Technology can drive new concepts. But trying to coin a new term is hard and takes time, which is a problem when you just want someone to "get it". (I know 'cause in the early 90's I coined the phrase "appliance" and it took the industry 2 years to get around to using it). So rather than coin a new phrase, sometimes it is much easier to use a well understood concept and just add one new wrinkle to it. The good science fiction writers do this all the time.
Here's a case in point. Back in 99 I saw that the Internet could actually be a useful vehicle for file storage. But it wasn't until last year when Amazon came out with S3 that you could actually do something useful. But still pretty primitive. Again, how do you convey this concept?

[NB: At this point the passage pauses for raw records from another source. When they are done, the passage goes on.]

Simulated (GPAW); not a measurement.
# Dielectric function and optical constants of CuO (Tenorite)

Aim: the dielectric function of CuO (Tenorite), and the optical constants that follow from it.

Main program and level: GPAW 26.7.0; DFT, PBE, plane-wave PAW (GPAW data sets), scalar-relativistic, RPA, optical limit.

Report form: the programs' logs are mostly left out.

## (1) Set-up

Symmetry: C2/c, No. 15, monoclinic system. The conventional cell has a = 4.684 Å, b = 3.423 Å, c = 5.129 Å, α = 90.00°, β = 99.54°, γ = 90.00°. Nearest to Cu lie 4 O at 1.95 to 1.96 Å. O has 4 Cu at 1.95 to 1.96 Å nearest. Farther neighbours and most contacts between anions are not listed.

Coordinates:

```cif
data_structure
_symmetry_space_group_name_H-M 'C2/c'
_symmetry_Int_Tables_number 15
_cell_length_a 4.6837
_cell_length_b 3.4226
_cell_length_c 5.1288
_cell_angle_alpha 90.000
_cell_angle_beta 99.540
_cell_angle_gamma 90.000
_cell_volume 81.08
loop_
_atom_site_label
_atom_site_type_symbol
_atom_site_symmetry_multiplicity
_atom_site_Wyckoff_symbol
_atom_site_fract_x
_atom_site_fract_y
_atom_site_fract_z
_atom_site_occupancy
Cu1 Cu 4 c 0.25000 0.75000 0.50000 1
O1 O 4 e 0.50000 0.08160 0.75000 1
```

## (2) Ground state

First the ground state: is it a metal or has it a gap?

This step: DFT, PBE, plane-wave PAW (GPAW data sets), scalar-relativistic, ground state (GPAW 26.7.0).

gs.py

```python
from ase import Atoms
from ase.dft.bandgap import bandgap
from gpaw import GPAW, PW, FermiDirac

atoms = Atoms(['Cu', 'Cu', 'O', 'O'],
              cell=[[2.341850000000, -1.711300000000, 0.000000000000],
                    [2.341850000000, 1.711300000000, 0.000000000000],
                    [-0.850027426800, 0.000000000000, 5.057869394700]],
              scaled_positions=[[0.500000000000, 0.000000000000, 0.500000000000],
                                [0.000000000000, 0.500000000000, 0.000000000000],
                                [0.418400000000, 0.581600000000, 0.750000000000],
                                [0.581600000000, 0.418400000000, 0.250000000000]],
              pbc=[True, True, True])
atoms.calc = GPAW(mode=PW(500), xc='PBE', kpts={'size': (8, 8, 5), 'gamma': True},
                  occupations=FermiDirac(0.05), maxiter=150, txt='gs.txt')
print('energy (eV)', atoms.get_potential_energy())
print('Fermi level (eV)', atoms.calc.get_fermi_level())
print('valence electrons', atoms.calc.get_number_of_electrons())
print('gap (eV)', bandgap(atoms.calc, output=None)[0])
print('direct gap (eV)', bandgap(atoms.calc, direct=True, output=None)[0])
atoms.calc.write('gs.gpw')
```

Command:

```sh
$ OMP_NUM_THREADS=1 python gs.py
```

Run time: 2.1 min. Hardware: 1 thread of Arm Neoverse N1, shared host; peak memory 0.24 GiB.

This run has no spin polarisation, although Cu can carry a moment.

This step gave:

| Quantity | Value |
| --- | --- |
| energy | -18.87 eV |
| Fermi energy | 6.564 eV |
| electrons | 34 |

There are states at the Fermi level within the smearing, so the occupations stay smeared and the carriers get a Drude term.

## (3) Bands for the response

Today I read a blog post by Tony who is in the storage business. There is a well defined storage method called Network Attached Storage (NAS), which provides high level intelligence to storage you just jack in anywhere into your network. This post and the fact I just installed an Iomega device yesterday got me thinking. So what if you took the fundamentals of NAS, but instead of a network, you had the Internet? Viola! Internet Attached Storage. So people in the business "get it", but instead of a physical device, you have virtual devices ( courtesy of Amazon). But you still need a good management layer on it which is what my new company does.
We'll see it this catches on. But if you have a new product or service which looks like something understood, but radically different in one key component, try changing out one word and see if it makes sense. It's a lot easier way to get your concept across.